Monday, October 29, 2007

Hyping the Terrorist Threat?

Paul Krugman, in his commentary today, takes on the GOP presidential candidates for hyping the threat from radical Islamist terrorism (via Memeorandum):

In America’s darkest hour, Franklin Delano Roosevelt urged the nation not to succumb to “nameless, unreasoning, unjustified terror.” But that was then.

Today, many of the men who hope to be the next president — including all of the candidates with a significant chance of receiving the Republican nomination — have made unreasoning, unjustified terror the centerpiece of their campaigns.

Consider, for a moment, the implications of the fact that Rudy Giuliani is taking foreign policy advice from Norman Podhoretz, who wants us to start bombing Iran “as soon as it is logistically possible.”

Mr. Podhoretz, the editor of Commentary and a founding neoconservative, tells us that Iran is the “main center of the Islamofascist ideology against which we have been fighting since 9/11.” The Islamofascists, he tells us, are well on their way toward creating a world “shaped by their will and tailored to their wishes.” Indeed, “Already, some observers are warning that by the end of the 21st century the whole of Europe will be transformed into a place to which they give the name Eurabia.”

Do I have to point out that none of this makes a bit of sense?

For one thing, there isn’t actually any such thing as Islamofascism — it’s not an ideology; it’s a figment of the neocon imagination. The term came into vogue only because it was a way for Iraq hawks to gloss over the awkward transition from pursuing Osama bin Laden, who attacked America, to Saddam Hussein, who didn’t. And Iran had nothing whatsoever to do with 9/11 — in fact, the Iranian regime was quite helpful to the United States when it went after Al Qaeda and its Taliban allies in Afghanistan.

Beyond that, the claim that Iran is on the path to global domination is beyond ludicrous. Yes, the Iranian regime is a nasty piece of work in many ways, and it would be a bad thing if that regime acquired nuclear weapons. But let’s have some perspective, please: we’re talking about a country with roughly the G.D.P. of Connecticut, and a government whose military budget is roughly the same as Sweden’s.

Meanwhile, the idea that bombing will bring the Iranian regime to its knees — and bombing is the only option, since we’ve run out of troops — is pure wishful thinking. Last year Israel tried to cripple Hezbollah with an air campaign, and ended up strengthening it instead. There’s every reason to believe that an attack on Iran would produce the same result, with the added effects of endangering U.S. forces in Iraq and driving oil prices well into triple digits.

Mr. Podhoretz, in short, is engaging in what my relatives call crazy talk. Yet he is being treated with respect by the front-runner for the G.O.P. nomination. And Mr. Podhoretz’s rants are, if anything, saner than some of what we’ve been hearing from some of Mr. Giuliani’s rivals.
It's interesting that Krugman completely dismisses the terminology of Islamofascism. Christopher Hitchens noted in his Slate column last week that Islamofascist terminology has been used widely to discuss Islam's totalitarian tendencies. Hitchens cited Malise Ruthven as the first to use the term in the 1990s, and Ruthven's current piece over at the New York Review discredits the notion that Islam is a "religion of peace."

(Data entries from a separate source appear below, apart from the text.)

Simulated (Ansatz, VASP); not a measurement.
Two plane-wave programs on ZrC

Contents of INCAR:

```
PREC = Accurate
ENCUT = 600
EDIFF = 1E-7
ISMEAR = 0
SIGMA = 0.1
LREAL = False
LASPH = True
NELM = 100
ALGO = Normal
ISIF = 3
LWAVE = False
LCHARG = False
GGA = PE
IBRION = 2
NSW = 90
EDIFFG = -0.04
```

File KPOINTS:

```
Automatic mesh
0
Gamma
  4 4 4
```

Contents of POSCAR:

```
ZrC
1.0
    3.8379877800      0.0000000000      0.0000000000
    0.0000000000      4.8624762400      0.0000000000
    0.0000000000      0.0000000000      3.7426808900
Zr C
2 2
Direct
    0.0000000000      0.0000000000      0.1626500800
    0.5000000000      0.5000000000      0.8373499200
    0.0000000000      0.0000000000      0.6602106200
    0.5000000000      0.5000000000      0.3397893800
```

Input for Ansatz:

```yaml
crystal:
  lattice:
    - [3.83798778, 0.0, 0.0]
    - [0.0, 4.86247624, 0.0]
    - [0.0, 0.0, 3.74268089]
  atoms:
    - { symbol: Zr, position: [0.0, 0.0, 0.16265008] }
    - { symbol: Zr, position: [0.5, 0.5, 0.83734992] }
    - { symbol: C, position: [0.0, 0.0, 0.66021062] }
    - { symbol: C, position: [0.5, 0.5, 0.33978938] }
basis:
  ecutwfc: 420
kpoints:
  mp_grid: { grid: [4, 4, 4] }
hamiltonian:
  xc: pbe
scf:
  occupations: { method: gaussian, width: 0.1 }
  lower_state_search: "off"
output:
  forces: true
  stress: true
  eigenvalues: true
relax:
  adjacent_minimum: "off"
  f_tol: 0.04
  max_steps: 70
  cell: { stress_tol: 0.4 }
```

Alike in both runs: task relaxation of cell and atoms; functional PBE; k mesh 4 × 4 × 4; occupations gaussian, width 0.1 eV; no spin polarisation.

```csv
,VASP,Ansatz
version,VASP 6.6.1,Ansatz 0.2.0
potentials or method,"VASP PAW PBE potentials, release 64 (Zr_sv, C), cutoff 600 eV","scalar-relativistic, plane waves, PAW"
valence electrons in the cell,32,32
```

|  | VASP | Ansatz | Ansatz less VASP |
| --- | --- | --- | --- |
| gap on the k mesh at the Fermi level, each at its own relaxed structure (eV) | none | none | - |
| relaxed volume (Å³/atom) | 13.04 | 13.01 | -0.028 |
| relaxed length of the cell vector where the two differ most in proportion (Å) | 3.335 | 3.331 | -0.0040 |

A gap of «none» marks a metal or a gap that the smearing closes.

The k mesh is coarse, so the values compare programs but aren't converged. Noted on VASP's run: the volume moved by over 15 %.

But Krugman doesn't have time to sort through genuine scholarly controversies over Islam. His project is to debunk an American foreign policy of firmness, especially of the neoconservative kind. (Krugman's not alone: Fareed Zakaria, a genuine scholar of international relations,
also took the administration to task for its warnings of an impending WWIII over Iranian nukes).

Note how Krugman's careful to hedge his argument by suggesting, sure, Islamist terrorism is a real threat, but not as bad a threat as the Bush administration's fear-mongering (and note as well Krugman's omission of any mention of Hillary Clinton, who, despite her disastrous flip-flopping on national security, clearly recognizes the gravity of the terrorist threat).

That's simple, and hypocritical.

But let's be clear: Norman Podhoretz has the temerity to state openly what many people know full well: The international sanctions regime against Iranian nuclear development
has run its course, failing to prevent Iran's eventual establishment of strategic capability. A military strike may be the only course of action that fully decapitates Iran's potential to back its goals for Shiite domination of the Middle East with nuclear weapons.

As I've noted before,
Krugman's an economist by training. But he's obviously having fun with his gig as a New York Times columnist, and he certainly feeds the cravings among the crackpot, hard-left surrender forces for ideological denunciations of any and all things neoconservative.